Book Review: Between the World and Me

Between the World and MeBetween the World and Me by Ta-Nehisi Coates

If the point of a book is to experience the world from another’s viewpoint, just for a little while, this book succeeds. It’s short, around 150 pages in the hardback, and it takes the frame of a father’s letter to his son. It’s dark enough that I appreciated the short length. Some information is hard to take in large doses.
Coates has an impressive use of cadence and meter not often seen in modern literature. If this book were read aloud in a park, people would veer off the path to come closer and hear what was being said, perhaps mistaking it for long-form poetry. A fan of his attributed that to his Hip-Hop roots. The pleasantness of the prose helped ease the sadness of the message.

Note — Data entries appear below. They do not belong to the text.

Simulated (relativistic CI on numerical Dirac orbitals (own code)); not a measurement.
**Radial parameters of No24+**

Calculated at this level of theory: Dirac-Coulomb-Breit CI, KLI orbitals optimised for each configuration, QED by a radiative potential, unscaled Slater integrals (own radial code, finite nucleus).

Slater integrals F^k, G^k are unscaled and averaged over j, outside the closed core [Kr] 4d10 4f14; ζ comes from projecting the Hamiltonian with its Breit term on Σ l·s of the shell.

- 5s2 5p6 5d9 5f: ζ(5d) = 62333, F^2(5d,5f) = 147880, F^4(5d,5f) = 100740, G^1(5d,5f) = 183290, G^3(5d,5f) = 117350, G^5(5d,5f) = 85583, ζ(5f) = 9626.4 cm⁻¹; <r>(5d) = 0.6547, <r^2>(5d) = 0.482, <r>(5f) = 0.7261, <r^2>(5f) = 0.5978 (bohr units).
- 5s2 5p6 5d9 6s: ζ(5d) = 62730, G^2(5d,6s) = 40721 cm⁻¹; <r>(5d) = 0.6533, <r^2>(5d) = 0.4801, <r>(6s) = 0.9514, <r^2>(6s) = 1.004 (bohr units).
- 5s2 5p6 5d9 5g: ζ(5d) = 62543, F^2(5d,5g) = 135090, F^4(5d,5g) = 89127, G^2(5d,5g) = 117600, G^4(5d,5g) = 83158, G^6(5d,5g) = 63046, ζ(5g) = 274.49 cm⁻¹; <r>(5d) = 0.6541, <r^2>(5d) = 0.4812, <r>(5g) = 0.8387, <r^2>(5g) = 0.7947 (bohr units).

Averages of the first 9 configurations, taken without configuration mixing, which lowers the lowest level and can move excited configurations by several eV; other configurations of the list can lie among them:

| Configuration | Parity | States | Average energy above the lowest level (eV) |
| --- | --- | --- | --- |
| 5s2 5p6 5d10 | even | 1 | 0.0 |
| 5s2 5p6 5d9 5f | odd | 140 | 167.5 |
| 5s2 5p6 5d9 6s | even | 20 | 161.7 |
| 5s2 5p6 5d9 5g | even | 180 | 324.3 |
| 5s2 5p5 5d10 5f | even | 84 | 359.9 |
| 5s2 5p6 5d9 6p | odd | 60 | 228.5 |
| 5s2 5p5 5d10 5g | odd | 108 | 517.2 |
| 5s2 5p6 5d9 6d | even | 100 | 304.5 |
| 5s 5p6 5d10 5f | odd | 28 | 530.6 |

Most of what Coates focuses on is police brutality, and how it’s a reflection of an American culture that invented the concept of “white” to give the concept of “black” meaning. Before Americans considered themselves “white” they had other tribes, like Mennonite or Italian or Jewish or Greek. He writes about what it’s like to be raised in a country where you have known intrinsically that the powers that be do not value your right to an unharmed body. He centers this discussion around the story of a college friend, who despite having excelled in every other way, still lost his life to police brutality.

Coates puts some things into words which I knew but couldn’t describe well. He also told me a lot of things I ought to have known but didn’t, and some things I couldn’t possibly have known and may never understand. He made me think about the history of race relations, and police brutality, and the consequences of living in fear. I recommend this for American readers.